Runge-Kutta Method for a double pendulum

1. Nov 29, 2013

heycoa

Hello, I am trying to program a double pendulum via the 4th order Runge-Kutta method and I cannot seem to be getting the right output. At first I used the Euler-Cromer method, but now I am aiming to make it more accurate.

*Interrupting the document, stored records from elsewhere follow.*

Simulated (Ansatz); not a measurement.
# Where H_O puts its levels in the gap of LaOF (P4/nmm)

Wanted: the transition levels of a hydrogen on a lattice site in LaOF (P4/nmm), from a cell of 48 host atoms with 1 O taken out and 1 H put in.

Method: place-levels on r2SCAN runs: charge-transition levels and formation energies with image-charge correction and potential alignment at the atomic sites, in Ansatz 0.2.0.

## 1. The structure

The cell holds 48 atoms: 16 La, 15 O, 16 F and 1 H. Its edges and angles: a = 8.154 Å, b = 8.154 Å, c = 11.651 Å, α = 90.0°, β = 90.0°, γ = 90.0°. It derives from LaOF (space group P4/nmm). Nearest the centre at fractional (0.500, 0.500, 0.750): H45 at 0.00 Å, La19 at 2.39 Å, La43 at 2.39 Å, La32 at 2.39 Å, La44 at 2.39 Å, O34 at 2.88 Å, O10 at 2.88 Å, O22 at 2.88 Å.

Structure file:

1. The problem statement, all variables and given/known data

I have the equations of motion: d(omega)/dt and d(theta)/dt = omega

also, my step size is "h"

2. Relevant equations

The Runge-Kutta method can be found here: http://en.wikipedia.org/wiki/Runge–Kutta_methods

3. The attempt at a solution

for omega I tried the following:
k1=d(omega)/dt
k2=d(omega)/dt + 0.5*h*k1
k3=d(omega)/dt + 0.5*h*k2
k4=d(omega)/dt + 0.5*h*k3

omega= omega_initial + (1/6)*h*(k1 + 2*k2 + 2*k3 + k4)

and for theta:
k1=omega
k2=omega + 0.5*h*k1
k3=omega + 0.5*h*k2
k4=omega + 0.5*h*k3

theta = theta_initial + (1/6)*h*(k1 + 2*k2 + 2*k3 + k4)

Last edited: Nov 29, 2013
2. Nov 29, 2013

pasmith

Not quite; the $k_i$ are vectors with one component for each variable, and you need to compute each component of $k_1$ before computing any components of $k_2$ and so forth. Thus if you have $x = (x_1, \dots, x_N)$ and you wish to solve $\dot x = f(x)$ then you would need (in C):
Code (Text):

double k1[N], k2[N], k3[N], k4[N], xTemp[N], xNew[N];

for(i = 0; i < N; i++)
{
k1[i] = f(xOld)[i];
}

for(i = 0; i < N; i++)
{
xTemp[i] = xOld[i] + 0.5*dt*k1[i];
}

for(i = 0; i < N; i++)
{
k2[i] = f(xTemp)[i];
}
for(i = 0; i < N; i++)
{
xTemp[i] = xOld[i] + 0.5*dt*k2[i];
}

with similar loops to calculate $k_3$ and $k_4$.

Of course if you're using a language which understands vector operations then you don't need to expressly loop through the components.

3. Nov 29, 2013

heycoa

Thank you very much for the response! But I'm not sure I understand. What is N here?

4. Nov 29, 2013

heycoa

I guess I just dont understand what K is. In my case, is K the slope of d(omega)/dt? So do I have to take the derivative of d(omega)/dt and then calculate the slope at each point?